Iraq’s electricity investment dilemma: who takes the risk?
Iraqi Prime Minsiter Mohammed Shia al-Sudani tours the Al-Quds power station northeast of Baghdad on May 31, 2023. (Photo credit: Prime Minister's Office)
BAGHDAD - As Iraq seeks out foreign companies to improve and expand its ailing power grid, one key contractual issue is imposing a big obstacle: neither the government nor its prospective business partners want financial responsibility for the risks arising from the country's difficult investment climate.
Power plant investors generally expect contracts with so-called "Take or Pay" clauses, which guarantee that the government will pay a certain amount regardless of how much electricity is actually taken for consumption. Such terms protect the investor in case the government fails to provide feedstock or maintain the transmission and distribution systems that connect supply with demand.
Many Iraqi politicians and government leaders, on the other hand, have in recent years expressed strong opposition to the Take or Pay model, arguing they unfairly put all of the risk on Iraq.

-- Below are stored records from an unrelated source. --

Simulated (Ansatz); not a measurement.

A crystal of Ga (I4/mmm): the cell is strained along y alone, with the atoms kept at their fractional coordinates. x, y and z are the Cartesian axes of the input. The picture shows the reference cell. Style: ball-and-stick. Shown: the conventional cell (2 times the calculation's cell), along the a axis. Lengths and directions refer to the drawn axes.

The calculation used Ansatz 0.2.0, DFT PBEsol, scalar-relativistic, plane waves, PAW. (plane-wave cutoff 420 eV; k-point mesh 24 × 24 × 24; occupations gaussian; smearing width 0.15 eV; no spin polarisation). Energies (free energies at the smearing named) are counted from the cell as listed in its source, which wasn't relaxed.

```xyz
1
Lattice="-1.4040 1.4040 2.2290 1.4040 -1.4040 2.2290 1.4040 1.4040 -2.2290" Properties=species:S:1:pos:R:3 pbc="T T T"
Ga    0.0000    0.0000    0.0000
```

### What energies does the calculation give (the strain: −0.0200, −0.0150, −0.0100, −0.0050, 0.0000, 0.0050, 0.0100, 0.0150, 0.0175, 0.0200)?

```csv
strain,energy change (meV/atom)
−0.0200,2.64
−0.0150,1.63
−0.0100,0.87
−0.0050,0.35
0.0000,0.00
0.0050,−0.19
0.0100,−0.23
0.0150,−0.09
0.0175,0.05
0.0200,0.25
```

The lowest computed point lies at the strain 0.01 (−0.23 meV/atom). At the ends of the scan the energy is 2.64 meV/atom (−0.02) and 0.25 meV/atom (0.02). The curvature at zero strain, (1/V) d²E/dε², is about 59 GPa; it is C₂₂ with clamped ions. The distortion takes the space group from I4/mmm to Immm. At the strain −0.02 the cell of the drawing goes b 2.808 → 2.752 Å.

“The Take or Pay wording is unjust for the Iraqi state and government because in the event of any problem with the transmission wires or fuel shortages, the investor receives all its dues, without any reduction,” said Uday Awad, a member of the Parliament Finance Committee with the Asaib Ahl al-Haq group. “We consider this format inequitable, and it is a negative for the Iraqi economy, with great wastage of public funds.”